‘You’re Next’: Slasher film improves as characters die
A movie review of “You’re Next,” a slasher film that starts poorly but gets better once most of the cast has been butchered.
The Hollywood Reporter
‘You’re Next,’ with Joe Swanberg, Ti West, A.J. Bowen, Sharni Vinson. Directed by Adam Wingard, from a screenplay by Simon Barrett. 96 minutes. Rated R for strong bloody violence, language and some sexuality/nudity. Several theaters.
The Hollywood Reporter does not provide star ratings with reviews.
“You’re Next” is a nasty little slasher film that starts poorly but gets better once most of the cast has been butchered.
Indie film figures Joe Swanberg and Ti West play two attendees at a party where four siblings and their significant others are celebrating their parents’ 35th wedding anniversary. Most tolerable among this largely annoying crew are Crispian (A.J. Bowen), a college professor, and his Australian girlfriend, Erin (Sharni Vinson).
The irritation factor grows substantially after the first slaying at this remote Tudor mansion, when half the female cast seems to be competing to shriek the longest.
An unknown number of men, wearing animal masks and wielding crossbows, are stalking the family. Director Adam Wingard and screenwriter Simon Barrett start with a few quick killings in which the victims are behaving so stupidly they’re practically asking to die.
Most frustrating during the film’s first half is that only one among the 10 characters, Erin, has anything approaching a self-preservation instinct. While others scream or stand around dumbly, she hustles off to lock windows and gather weapons.
While the mask-wearing villains have a hard time delivering the kind of novel slayings horror fans demand, Erin musters the ferocity to compensate when she meat-tenderizes an attacker’s skull — and that’s when the movie starts to turn fun.
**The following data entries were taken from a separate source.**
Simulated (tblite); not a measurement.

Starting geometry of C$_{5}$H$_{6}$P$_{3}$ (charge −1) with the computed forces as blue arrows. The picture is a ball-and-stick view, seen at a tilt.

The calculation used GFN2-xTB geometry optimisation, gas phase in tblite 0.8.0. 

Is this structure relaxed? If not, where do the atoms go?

In the absence of sympathetic characters, a little humor would have gone a long way. But aside from a near-miss sex scene in a bed shared by a corpse, there’s practically none on hand.
Only when the reasons for the attack become clear does the movie find its feet, but “You’re Next” ends on a high enough note that buzz on the way out of the theater should work in its favor.